By Rob Kershaw - LDRS
Councillors in Torridge have overwhelmingly called for the district council to campaign against a ban on wild camping in Dartmoor.
Last month, a court ruling made it illegal to pitch tents in Dartmoor without the landowner’s permission. Days later though, the national park came to an agreement with some landowners, and will pay them to allow people to camp. However, this is a year-long agreement, and the right to wild camp can still be removed at any time.
Liberal Democrats leader Cllr Cheryl Cottle-Hunkin (Liberal Democrat, Great Torrington) believes everyone should be able to freely roam and camp on the moor as long as they follow the ‘leave no trace’ principle.
While the Ten Tors event and camping for Duke of Edinburgh events are allowed again, Cllr Cottle-Hunkin is concerned for future participants.
“The recent court ruling to ban the right to wild camp really does affect the people of Torridge,” she said at a full council meeting on Monday [20 February]. “And I am deeply concerned on how this will impact on future generations.”
Cllr Cottle-Hunkin called on the authority to write to MP Sir Geoffrey Cox and prime minister Rishi Sunak to overrule last month’s judgement and reinstate the right to wild camp on Dartmoor.
The Lib Dem leader’s motion was not heard at the last full council meeting as the matter was not thought to affect Torridge residents specifically. Cllr Nick Laws (Independent, Westward Ho!) described this decision as “shocking”.
“We can’t just allow this to go forward,” he said. “We’ve got to put our weight behind it, it’s absolutely essential. Please, any time that the people of Torridge are affected, I don’t think we should be going by a rule book.
“And to see rules laid down for the sake of it is not good. We’ve got to resist it.”
Cllr David Hurley (Conservative, Shebbear and Langtree) disagreed with his colleagues.

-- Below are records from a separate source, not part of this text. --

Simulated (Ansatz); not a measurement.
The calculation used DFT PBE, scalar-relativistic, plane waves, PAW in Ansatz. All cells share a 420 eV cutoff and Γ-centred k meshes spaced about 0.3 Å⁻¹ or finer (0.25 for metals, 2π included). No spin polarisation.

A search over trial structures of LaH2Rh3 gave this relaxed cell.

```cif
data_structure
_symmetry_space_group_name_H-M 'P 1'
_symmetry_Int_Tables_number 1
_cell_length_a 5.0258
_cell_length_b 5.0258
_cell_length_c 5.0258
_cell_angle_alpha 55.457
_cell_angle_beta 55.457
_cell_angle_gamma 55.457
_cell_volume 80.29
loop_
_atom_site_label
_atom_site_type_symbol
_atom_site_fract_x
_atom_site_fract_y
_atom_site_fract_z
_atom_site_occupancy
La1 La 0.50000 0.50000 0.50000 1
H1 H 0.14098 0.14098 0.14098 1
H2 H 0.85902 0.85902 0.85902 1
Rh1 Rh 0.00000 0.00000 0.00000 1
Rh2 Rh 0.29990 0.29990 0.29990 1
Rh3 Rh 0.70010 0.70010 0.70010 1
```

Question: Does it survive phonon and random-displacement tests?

“Surely this is something for the landowners to decide,” he said. “The landowner surely owns the land, and it’s up to them to decide whether they allow someone free camping or not. Where does it stop?”
Cllr Philip Hackett (Independent, Broadheath) argued that “it’s not a matter of lobbying,” adding that any appeal would need to be “on points of law.”
Nonetheless, the council agreed to write to Sir Geoffrey, the relevant secretaries of state and the prime minister to try to get the court ruling overturned.